Businesses delay investment due to double dip, says poll
An IoD survey shows low confidence among business leaders
Business leaders think there is little or no chance of the economy emerging from the double dip this year, forcing companies to put off investment due to economic uncertainties, a new poll showed on Wednesday.
Of almost 1,300 members of the Institute of Directors polled in its latest study of business opinion, 76 percent had delayed investment decisions while 65 percent had postponed hiring staff.
The poll showed 44 percent said they had postponed at least one investment or employment decision this year due to business or economic uncertainties.
Adding more pressure on the coalition government, the majority of IoD members polled consider the government to have been “ineffective” in every critical area that affected business growth including tax, regulation, education and infrastructure.
Over two-thirds of respondents thought the government had been ineffective in reducing regulation and tax complexity, while 62 percent thought they had not been effective in simplifying employment law.
Graeme Leach, IoD’s chief economist said the “overwhelming opinion of our members is that [the government] are doing too little, too slowly”.
“Business is battening down the hatches in the expectation that the recession will continue for the rest of the year. That is bad news for the economy at large, because decisions to invest money or take on more staff are being postponed until things look up,” saidLeach.
“If the Coalition wants to break this cycle of low economic confidence, then they need to take some bold steps that will make a real difference to the cost and complexity of doing business in the UK.”

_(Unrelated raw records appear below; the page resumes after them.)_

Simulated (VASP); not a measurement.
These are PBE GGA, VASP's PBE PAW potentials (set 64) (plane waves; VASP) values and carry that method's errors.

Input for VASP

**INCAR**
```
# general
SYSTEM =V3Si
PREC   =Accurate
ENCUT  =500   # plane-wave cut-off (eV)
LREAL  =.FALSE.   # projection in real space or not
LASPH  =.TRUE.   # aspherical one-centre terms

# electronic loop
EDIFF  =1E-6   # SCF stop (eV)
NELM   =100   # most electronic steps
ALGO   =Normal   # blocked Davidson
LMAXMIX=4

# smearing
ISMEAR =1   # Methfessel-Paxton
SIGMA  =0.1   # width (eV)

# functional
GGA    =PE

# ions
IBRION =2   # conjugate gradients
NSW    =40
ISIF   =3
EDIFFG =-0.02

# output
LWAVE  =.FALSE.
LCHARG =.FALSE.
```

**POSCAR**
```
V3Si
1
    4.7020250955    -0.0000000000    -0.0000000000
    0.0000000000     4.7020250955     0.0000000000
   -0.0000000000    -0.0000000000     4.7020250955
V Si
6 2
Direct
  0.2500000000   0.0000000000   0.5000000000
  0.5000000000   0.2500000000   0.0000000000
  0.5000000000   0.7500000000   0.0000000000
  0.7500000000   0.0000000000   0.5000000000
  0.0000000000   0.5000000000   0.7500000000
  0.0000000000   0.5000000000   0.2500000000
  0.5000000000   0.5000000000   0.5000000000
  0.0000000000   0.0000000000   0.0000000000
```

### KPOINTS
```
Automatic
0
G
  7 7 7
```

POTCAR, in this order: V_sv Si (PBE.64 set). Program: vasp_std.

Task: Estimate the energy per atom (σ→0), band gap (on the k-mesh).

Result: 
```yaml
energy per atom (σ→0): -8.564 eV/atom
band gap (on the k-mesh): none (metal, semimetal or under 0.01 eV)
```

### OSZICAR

The government is increasingly coming under fire for failing to kick start the economy despite some lacklustre attempts at credit easing measures. Even the International Monetary Fund recently told chancellor George Osborne he may have to curb his strict austerity plan to boost the economy.
A central tenet of this government has been to retain the UK’s triple A credit rating by reducing one of the largest peace time budget deficits. But recently Treasury minister Danny Alexander said the triple A rating wasn’t the “be-all and end-all”.